London’s pre-eminence as a global financial powerhouse has often been brought to attention throughout the Brexit debate. The capital plays a pivotal role in the UK, European and global economy – it continues to be a hub and there is an overriding consensus that this must remain the case.

London is the home of numerous reputable clearing houses – which are responsible for facilitating the exchange of international payments. LCH, the London based clearing house, plays an integral part in euro-denominated worth $836.6bn and $1.76 trillion in dollar-denominated contracts. Additionally, there are opportunities beyond Europe as the UK is vital in the trading of multiple other currencies: Swiss, Australian, Canadian and around £46bn of Japanese Yen.

Recently, concerns have arisen over the implications for the trillions of pounds’ worth of contracts that could be unaccounted for in the event of a no deal Brexit. Yesterday, the Association for Financial Markets in Europe, an organisation that campaigns for the continents largest banks, penned a public letter to the European Commission’s head of financial stability, calling for the “urgent need…to address risks to financial and market stability” if Britain is to leave the EU with no deal.

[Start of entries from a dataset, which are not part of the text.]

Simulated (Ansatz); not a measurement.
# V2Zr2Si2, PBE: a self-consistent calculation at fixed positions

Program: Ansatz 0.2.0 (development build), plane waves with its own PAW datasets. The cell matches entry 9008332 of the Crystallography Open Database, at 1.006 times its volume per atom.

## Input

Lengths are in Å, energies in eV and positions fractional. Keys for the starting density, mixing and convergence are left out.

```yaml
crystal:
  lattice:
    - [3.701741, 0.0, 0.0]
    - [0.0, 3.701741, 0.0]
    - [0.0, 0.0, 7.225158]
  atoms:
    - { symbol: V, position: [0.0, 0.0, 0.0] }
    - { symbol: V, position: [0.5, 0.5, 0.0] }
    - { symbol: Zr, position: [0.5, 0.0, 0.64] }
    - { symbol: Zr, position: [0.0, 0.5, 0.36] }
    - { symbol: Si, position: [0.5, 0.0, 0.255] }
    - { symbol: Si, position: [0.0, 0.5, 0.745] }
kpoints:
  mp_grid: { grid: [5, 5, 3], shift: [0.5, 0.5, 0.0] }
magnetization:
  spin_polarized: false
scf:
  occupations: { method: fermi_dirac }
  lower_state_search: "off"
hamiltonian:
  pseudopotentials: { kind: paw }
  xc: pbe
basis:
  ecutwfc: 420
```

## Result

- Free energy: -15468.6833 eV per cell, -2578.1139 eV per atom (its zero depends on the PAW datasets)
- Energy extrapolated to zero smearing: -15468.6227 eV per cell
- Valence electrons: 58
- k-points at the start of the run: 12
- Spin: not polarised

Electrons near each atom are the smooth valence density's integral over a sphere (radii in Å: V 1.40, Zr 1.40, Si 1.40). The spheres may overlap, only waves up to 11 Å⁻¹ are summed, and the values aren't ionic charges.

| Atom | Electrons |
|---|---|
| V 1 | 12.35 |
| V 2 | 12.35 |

As the UK works tirelessly to prepare for all scenarios, the EU seems reluctant to reciprocate these efforts. The Bank of England, recognising the importance of the UK, has implored European authorities to show willingness in finding a solution. Despite these warnings, in the move that could see mutually-destructive outcomes, the EU has threatened to transfer the principal clearing houses from London to a continental location.

The EU has attempted to use this issue as leverage within negotiations – misunderstanding the complexity of how Europe’s financial sector operates and the significant role that London plays. These developments are yet another example of the EU’s stubbornness to avoid compromise.